When Adriana Chavela emigrated from Mexico City to Hendersonville in 2003 — joining her parents who had lived there since 1996, when her father retired as a pilot for Aero Mexico — the resident Hispanic community was still very small. “There was one Mexican store on Four Seasons Boulevard,” she remembers. “But they didn’t have a carniceria or many of the things we needed. To get things to cook, we went to the La Unica Mexican store in Greenville once a week.”
As the Hispanic community in Hendersonville grew, so did Chavela’s vision to nurture that growth and build bridges between immigrants and the existing community. In the freshly painted entry of the 100-year-old Ernest W. Ewbank home in Jackson Park, the center is now running with activities such as salsa and bachata dancing, folklore for adults and kids and different networking events. An open house will take place on Thursday, March 26.

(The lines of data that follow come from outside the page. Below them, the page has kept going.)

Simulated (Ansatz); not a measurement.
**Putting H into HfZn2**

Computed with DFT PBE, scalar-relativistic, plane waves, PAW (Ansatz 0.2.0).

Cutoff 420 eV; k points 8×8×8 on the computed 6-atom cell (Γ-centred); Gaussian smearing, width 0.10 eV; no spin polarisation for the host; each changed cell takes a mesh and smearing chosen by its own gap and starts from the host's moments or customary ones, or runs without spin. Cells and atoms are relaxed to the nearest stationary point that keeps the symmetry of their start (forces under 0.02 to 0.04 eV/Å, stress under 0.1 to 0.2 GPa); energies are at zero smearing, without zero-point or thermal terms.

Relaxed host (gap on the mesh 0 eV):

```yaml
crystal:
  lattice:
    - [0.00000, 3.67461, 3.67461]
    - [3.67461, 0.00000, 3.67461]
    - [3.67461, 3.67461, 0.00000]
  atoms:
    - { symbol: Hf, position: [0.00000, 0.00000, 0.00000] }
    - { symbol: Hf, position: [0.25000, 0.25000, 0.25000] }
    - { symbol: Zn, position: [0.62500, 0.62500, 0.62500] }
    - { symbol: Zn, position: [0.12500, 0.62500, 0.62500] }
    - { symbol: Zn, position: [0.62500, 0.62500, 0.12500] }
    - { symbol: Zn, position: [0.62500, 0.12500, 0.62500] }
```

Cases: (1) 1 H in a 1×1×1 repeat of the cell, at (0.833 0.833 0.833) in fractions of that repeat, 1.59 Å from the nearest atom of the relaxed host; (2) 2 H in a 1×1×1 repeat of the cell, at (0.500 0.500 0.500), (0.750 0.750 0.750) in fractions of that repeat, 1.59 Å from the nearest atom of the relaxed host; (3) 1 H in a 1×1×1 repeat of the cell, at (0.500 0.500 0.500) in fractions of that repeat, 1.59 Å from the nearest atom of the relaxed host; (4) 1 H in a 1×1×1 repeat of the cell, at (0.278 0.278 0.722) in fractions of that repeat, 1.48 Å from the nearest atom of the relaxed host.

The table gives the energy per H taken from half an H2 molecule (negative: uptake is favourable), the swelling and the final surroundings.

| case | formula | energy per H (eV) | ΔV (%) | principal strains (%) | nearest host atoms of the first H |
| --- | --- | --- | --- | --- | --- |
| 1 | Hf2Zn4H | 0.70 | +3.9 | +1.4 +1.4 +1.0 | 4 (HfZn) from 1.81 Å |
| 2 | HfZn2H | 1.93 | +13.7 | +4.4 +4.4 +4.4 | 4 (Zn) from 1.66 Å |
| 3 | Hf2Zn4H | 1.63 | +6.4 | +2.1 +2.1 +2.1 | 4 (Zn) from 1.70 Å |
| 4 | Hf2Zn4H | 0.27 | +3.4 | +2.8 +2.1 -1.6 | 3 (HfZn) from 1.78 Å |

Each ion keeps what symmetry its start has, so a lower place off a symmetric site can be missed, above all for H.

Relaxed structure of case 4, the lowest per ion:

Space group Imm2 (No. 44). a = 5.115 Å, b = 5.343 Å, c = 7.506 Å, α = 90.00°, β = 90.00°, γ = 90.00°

“The house hasn’t been used much over the years, so people who come to the park for walking and tennis have been stopping in and asking what is happening,” Chavela says. “When we tell them, they want to know when we will be open and how to be involved. They have been very welcoming.”
The Hola Cultural Center is intended to provide a central, physical location where people from all cultures can connect through the arts. It will serve as an active partner in the educational, economic and cultural development of diverse groups of people in Western North Carolina.
The timeline of the center can be traced to 2013. After two companies she worked for closed their Hendersonville offices, Chavela launched Hola Carolina magazine. “I had two kids on my own and no job. The idea for the magazine came to me in a dream, and I used my last $200 to put together a media kit,” she says. “I knocked on doors everywhere and sold the first copy in two weeks.”
Hola Carolina was by no means an overnight success, but its exposure and influence spread when the magazine began sponsoring and producing Hendersonville’s International Children’s Day Festival in Jackson Park and creating new multicultural celebrations such as Fiesta Hendersonville in downtown Hendersonville and Hola Asheville in Pack Square Park.
When applying for permits and soliciting sponsorships, Chavela was consistently asked if Hola Carolina was part of a nonprofit organization. The magazine did not, so she went to the Community Foundation of Henderson County for advice. “When Adriana asked us for help in starting a nonprofit to support some of the things she wanted to do, we pointed her in the direction of other groups doing similar things,” remembers McCray Benson, president and CEO. “They really took the reins and sought out similar groups and mentors.”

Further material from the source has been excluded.